Fast Integer Square Root For 8051
Fast integer square root computation in 8051 assembly
Introduction
Some microcontroller (MCU) appications need to compute the integer square root (sqrt
) function, quickly (i.e. avoiding division), and using a small number of instructions. This tip shows the implementation of 'Fast Integer Square Root' algorithm, described by Ross M. Fossler in Microchip's application note TB040.
While such application note reports the source code for the Microchip P18C252
MCU, here, the implementation for the 8051
MCU is shown.
Note, just a sketch of the algorithm is presented here, since the exact specification is given by the (provided) C source code. Anyway, I warmly encourage you reading the original Fossler paper.
The Goal
The goal is finding the integer approximation of the square root of a 16-bit
unsigned number, expressed as an unsigned 8-bit
(byte
) number.
Namely, the 16-bit number will be the argument of the assembly routine, the approximation of the number square root will be the routine return value.
The Algorithm
The algorithm is very simple: Iteratively, starting from most significant position (bit 7
of the byte), an 'additional' bit is added to a guess
number, then the squared guess
is compared with the routine argument (say arg
):
- If the
squared guess
is less thanarg
, then we keep the added bit in theguess
, shift the additional bit right and goto next iteration. - On the other hand, if the
squared guess
is greater thanarg
, then we remove the added bit from theguess
, shift the additional bit right and goto the next iteration.
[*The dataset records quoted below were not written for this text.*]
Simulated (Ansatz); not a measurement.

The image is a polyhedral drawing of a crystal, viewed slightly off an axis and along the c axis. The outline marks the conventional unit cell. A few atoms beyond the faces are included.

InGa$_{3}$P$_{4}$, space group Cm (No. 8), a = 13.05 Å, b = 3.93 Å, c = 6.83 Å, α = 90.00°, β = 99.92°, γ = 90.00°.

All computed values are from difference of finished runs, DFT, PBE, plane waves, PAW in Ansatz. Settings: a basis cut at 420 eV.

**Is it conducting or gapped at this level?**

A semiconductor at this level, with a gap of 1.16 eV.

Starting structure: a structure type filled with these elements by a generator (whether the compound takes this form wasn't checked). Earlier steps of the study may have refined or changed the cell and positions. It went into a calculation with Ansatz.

The process terminates either when the squared guess
is equal to the arg
or there is no more additional bit (it was shifted out of its byte).
The Code
The algorithm can be easily formulated using C
code.
uint8_t fast_sqrt_c(uint16_t n)
{
uint8_t g = 0x80; // initial guess
uint8_t b = 0x80; // 'additional' bit is in position 7
for (;;)
{
uint16_t g2 = g*g;
if ( g2 == n )
break; // an exact match is found
if ( g2 > n )
g ^= b; // here g*g > n, remove the added bit
b >>= 1; // shift right the 'addional' bit
if ( b == 0 )
break; // the 'additional' bit was shifted out, the iteration is complete
g |= b; // add the current 'additional bit'
}
return g;
}
The C
is useful because it
- represents a precise specification for the algorithm.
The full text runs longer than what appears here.